What Is It
Plato claimed that numbers exist in some mind-independent abstract heaven. Nominalists claim that there is no such heaven. Clearly, we can't see, hear, taste or feel numbers. But if there are no numbers what is mathematics all about? John and Ken count on a great discussion with Gideon Rosen from Princeton University, co-author of A Subject With No Object: Strategies for Nominalistic Interpretation of Mathematics.
What are mathematical objects? What kind of things are they? John claims that he has never seen a "three" or a "million". John mentions the notion of "ontology". The ontology of a particular thing refers to what it is made of, what its existence really entails.
Ken introduces Professor Gideon Rosen of Princeton University. John explains that school children are taught that numbers are just numerals. Plato on the other hand thought that numbers were non-physical, non-sensible things in a realm beyond time and space. Ken challenges the Platonist view. If numbers belong to this Platonic realm, they can not be causally active. If numbers are not causally active, how can be aware of them? Rosen explains that there are two answers to this question. One asserts that knowledge regarding numbers is acquired in a mysterious, para-psychological way. Rosen's view is that mathematical knowledge is required through doing mathematics.
Another view is that numbers are ideas in our minds. Rosen challenges this view. If "six" is just an idea, when I refer to "six", do I refer to the six in your mind or in my mind? There are infinitely many mathematical objects and most are not even thought of. Can there be "ideas" that no one has ever thought of?

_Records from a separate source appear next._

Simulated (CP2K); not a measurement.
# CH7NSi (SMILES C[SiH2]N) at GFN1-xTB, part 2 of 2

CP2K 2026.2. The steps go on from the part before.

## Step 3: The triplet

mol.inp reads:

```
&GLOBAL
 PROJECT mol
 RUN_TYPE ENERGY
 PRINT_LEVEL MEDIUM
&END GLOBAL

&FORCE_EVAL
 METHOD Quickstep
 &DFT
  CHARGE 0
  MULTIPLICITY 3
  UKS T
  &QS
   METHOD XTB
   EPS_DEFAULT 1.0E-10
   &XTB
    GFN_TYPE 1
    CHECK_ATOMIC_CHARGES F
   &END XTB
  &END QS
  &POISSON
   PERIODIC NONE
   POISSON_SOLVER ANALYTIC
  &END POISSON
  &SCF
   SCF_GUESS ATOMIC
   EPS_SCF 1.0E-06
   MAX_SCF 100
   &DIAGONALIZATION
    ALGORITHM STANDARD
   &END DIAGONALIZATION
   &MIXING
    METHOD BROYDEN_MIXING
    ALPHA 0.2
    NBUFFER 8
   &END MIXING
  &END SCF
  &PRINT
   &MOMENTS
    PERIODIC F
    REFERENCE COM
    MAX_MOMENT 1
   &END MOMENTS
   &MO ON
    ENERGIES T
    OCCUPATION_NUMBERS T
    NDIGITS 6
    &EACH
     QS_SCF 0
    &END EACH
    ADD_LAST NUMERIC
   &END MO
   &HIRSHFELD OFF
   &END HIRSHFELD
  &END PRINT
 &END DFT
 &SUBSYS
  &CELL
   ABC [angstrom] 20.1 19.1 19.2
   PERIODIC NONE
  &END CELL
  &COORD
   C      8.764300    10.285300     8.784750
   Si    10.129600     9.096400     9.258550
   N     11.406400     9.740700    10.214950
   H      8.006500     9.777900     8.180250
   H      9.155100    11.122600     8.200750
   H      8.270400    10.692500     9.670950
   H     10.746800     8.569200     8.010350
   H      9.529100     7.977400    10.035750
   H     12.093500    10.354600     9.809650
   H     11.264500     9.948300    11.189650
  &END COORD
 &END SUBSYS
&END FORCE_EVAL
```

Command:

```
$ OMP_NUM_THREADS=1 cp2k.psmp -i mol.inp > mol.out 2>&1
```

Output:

Ken explains a third view: there are no numbers in the same way that there is no Sherlock Holmes. Mathematics is simply fiction with certain constraints. Rosen points out that according to this view, statements such as "there is an even number between 1 and 3" are all false, since there are no even numbers, which isn't that intuitive.
Yet another view is that numbers are just abstractions from physical magnitudes. John points out that different units lead to assignment of different numbers to the same measurement. Rosen argues that it is doubtful to think that numbers are part of the real world. There are infinitely many numbers but there isn't an infinite amount of any quantity in the real world.
Do mathematicians need to care about what numbers really are? Does the ontology of mathematics matter to the purposes of math and science? Rosen explains that mathematicians don't need to answer philosophical questions about mathematics. They postulate the existence of numbers, in the fictional or Platonist sense, as a theorem, just as "2+2=4" is a theorem.